Romney on FOX now......weaseling

hatred for 47% of Americans.......stupidest thing anyone has heard from a candidate for president......."not elegantly stated"

he's finished!

Mitt Romney's latest campaign setback is a leaked video that shows him slagging the 47 percent of the population who, he says, will always vote for Barack Obama, because they want everything for free from the government.

The 47 percent number presumably refers to the percent of the population who don't pay Federal Income Taxes, which of course is just one kind of tax.

From the Tax Policy Center, these three pie charts show who those people are.
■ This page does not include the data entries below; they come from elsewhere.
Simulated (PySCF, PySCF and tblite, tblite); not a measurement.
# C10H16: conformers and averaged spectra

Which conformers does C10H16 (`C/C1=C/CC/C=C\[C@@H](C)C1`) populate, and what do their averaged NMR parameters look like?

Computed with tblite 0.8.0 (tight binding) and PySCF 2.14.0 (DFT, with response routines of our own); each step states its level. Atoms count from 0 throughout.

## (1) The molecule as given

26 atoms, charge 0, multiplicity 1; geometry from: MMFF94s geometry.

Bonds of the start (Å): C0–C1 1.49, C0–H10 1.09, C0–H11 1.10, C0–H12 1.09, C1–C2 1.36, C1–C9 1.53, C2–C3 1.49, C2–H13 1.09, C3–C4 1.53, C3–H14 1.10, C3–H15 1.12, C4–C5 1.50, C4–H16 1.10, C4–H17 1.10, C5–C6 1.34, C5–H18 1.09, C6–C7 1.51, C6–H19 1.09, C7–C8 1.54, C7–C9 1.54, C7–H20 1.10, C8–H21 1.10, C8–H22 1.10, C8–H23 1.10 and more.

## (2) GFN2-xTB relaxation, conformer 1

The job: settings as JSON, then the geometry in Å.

Kevin Roose at NYMag puts the data into words:

But back to the 47 percent. There are two primary ways to pay no (or negative) federal income taxes. The first is to be poor, and the second is to be elderly. In 2011, of the 18.1 percent of American households who paid no federal tax (meaning, no federal income or payroll tax), more than half were elderly, and most of the other half were non-elderly people making below $20,000 a year. The other sliver, roughly one in 20 non-payers, were people who made more than $20,000 in household income.

The reason being poor helps is because, with a combination of tax credits (like the earned income credit and the child credit) and deductions, many people earning under $20,000 a year can zero out their overall rate. The primary reason being elderly helps is that Social Security benefits aren't taxed as income, so if all (or most) of your income comes from your monthly Social Security check, your taxable income is marginal or non-existent.

So there you have it. The poor and elderly.

Meanwhile, Jim Antle at the conservative site The Daily Caller makes another salient point: The elimination of taxes on the very poor has been GOP policy starting with Reagan, and continuing through Bush:

When Ronald Reagan signed into law the Tax Reform Act of 1986, he boasted, “Millions of the working poor will be dropped from the tax rolls altogether, and families will get a long-overdue break with lower rates and an almost doubled personal exemption.”

Both the initial Reagan tax cuts of 1981 and indexing income taxes to inflation in 1985 had a similar effect.

In the 1990s, the Republican-controlled Gingrich Congress passed a $500 per child tax credit that also wiped out the income tax liability of many low- to moderate-income households.

“Fully 93 percent of the tax relief in our bill goes to taxpayers with annual incomes under $100,000, 76 percent goes to taxpayers with incomes under $75,000,” then-House Ways and Means Committe Chairman Bill Archer, a Texas Republican, said at the time. “If ever there was a tax plan for America’s forgotten middle class, this is it.”